Analyzing Hydrogen Production and Distribution Infrastructures Using Agent-Based Modeling and Simulation
Transitioning to a hydrogen-based energy infrastructure will require making critical decisions in a complex global environment that includes macroeconomic forces, energy markets, regulations, environmental considerations, and countless decision-making units (players) in many industries. Complicating this picture is that all of the factors and players involved will continuously interact with and exert influence on one another, causing each to adapt and exhibit new behaviors.
The immense complexity and variability of such a market system makes it virtually impossible to accurately predict outcomes by using conventional types of market models, which typically employ standard game theory techniques, such as repeated auctions, fluctuating supply and demand, profit and loss, etc. The number of variables and possible outcomes for a complex adaptive system (CAS) like the hydrogen economy is too large for models that rely only on such predetermined, overarching rules. This is where agent-based modeling and simulation (ABMS) enters the picture.

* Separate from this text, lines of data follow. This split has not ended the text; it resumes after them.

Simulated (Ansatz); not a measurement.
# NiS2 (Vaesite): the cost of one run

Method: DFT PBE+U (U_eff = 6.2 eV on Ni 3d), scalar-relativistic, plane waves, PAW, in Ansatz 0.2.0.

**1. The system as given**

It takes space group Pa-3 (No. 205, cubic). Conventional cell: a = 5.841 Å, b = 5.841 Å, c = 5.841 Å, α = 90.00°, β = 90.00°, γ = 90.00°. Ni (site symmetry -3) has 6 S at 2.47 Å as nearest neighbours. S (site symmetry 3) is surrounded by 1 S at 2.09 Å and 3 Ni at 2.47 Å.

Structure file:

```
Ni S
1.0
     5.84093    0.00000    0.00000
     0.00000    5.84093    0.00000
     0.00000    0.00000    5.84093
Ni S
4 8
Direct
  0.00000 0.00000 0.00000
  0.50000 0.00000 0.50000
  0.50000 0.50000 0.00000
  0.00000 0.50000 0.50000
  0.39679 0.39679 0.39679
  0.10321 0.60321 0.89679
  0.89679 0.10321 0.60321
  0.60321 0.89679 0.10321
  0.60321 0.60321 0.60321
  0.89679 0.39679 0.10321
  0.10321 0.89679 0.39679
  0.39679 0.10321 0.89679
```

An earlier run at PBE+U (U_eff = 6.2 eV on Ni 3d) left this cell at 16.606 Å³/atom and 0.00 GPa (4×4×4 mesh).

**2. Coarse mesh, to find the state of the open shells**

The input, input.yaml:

Argonne National Laboratory, with its world-class expertise in the study of complex, interdependent systems, was chosen by the U.S. Department of Energy to use ABMS to analyze the development of our nation's hydrogen infrastructure system. Key goals include:
- Determining how the hydrogen CAS might progress
- Understanding what the intermediate transition stages might be
- Identifying factors that could potentially destabilize infrastructure development, and actions or events that could aid system development
- Determining how far the system could swing in one direction or another before it corrects itself or possibly collapses

ABMS consists of a set of self-directed agents (each representing a player) that have specific traits. These agents operate within a framework that simulates the players' decisions and interactions and facilitates studying the macroscale consequences of these interactions. The ability to deal with the nonlinear nature of the hydrogen market evolution, where a small change in initial conditions or an accumulation of small effects will produce dramatically different end results, helps set ABMS apart from other modeling approaches.
The results of Argonne's ABMS analysis will be used to help identify what actions might affect the rate and stability of the hydrogen market development, and how or when technological or cost-reducing innovations might aid or detract from market growth.